So I’ve begun reading through Luther’s works. Where did I start? Where else but where it all began, his Ninety-Five Theses.
Now, just in case you are not au fait with this piece of writing, it is legend!
Firstly, Luther’s Ninety-Five Theses was not written in ’95 in whatever century you might like to choose. It has come to been known as such because it contains 95 points or theses (plural of thesis) 🙂
The second thing to know is that Luther’s Ninety-Five Theses is not a great protestant declaration, but rather an anti-16th-century-Catholic-abuse declaration. The full title of the writing is called, The Disputation on the Power and Efficacy of Indulgences. In short, Luther was railing against the Catholic practice of selling indulgences so that God would do away with one’s temporal punishment for sins already forgiven.
Let’s say this era wasn’t the high point of the Catholic Church.
The point of this post however is thesis number 92:
92. Away, then, with all those prophets who say to the people of Christ, ‘Peace, peace,’ and there is no peace!
I am reminded of Colossians 1 where we read about Paul speaking about how the gospel was bearing fruit in the lives of the Colossian believers since the day they first heard it from the great man Epaphras (1:6-7). The Colossians were not promised fruit but deprived of the seed that produced it, not at all! The gospel was given and fruit was produced.
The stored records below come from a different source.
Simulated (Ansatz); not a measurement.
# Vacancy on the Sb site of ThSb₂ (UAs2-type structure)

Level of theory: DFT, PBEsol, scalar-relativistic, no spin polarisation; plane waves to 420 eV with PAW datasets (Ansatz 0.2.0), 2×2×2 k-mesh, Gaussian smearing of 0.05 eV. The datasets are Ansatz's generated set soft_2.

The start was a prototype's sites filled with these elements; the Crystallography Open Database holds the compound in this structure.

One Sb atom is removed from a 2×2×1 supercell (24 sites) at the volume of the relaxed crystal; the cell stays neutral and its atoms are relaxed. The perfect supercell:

To demonstrate that they have not been deprived of the fruit producing agent Paul continues to tell them the gospel. Having just stated the gospel, Paul states emphatically in 1:23, ‘This is the gospel that you heard and that has been proclaimed to every creature under heaven, and of which I, Paul, have become a servant’.
Luther is calling the Catholic money machine out on this one and saying that they promised the world, but delivered an atlas. They promise so much through the indulgences and the like, but in fact did nothing more than empty their pockets.
They promised peace, but they received nothing.
Would we dare do the same? Offer something that the cross does not give? Or perhaps worse, offer what the cross gives, but neglect to communicate the cross?
How dare Christians offer peace through the cross (95th thesis) and instead provide shackles, hostility and burden. How dare we offer salvation but teach law and condemnation in the name of eliciting personal change.
Luther says, ‘Away with them!’
It might not be the 16th century and we might not be Catholic, but we can abuse, subjugate, and withhold blessing from the church just as well by withholding the gospel and thus its fruit from the church if it is not explicitly communicated.
Let’s not pretend or assume to teach the gospel, let’s teach it. If you not teaching the content of the gospel then you are not teaching the gospel:
I Corinthians 15:1-8
Now, brothers and sisters, I want to remind you of the gospel I preached to you, which you received and on which you have taken your stand. 2 By this gospel you are saved, if you hold firmly to the word I preached to you. Otherwise, you have believed in vain.
3 For what I received I passed on to you as of first importance: that Christ died for our sins according to the Scriptures, 4 that he was buried, that he was raised on the third day according to the Scriptures, 5 and that he appeared to Cephas, and then to the Twelve. 6 After that, he appeared to more than five hundred of the brothers and sisters at the same time, most of whom are still living, though some have fallen asleep.
This is the gospel that bears fruit.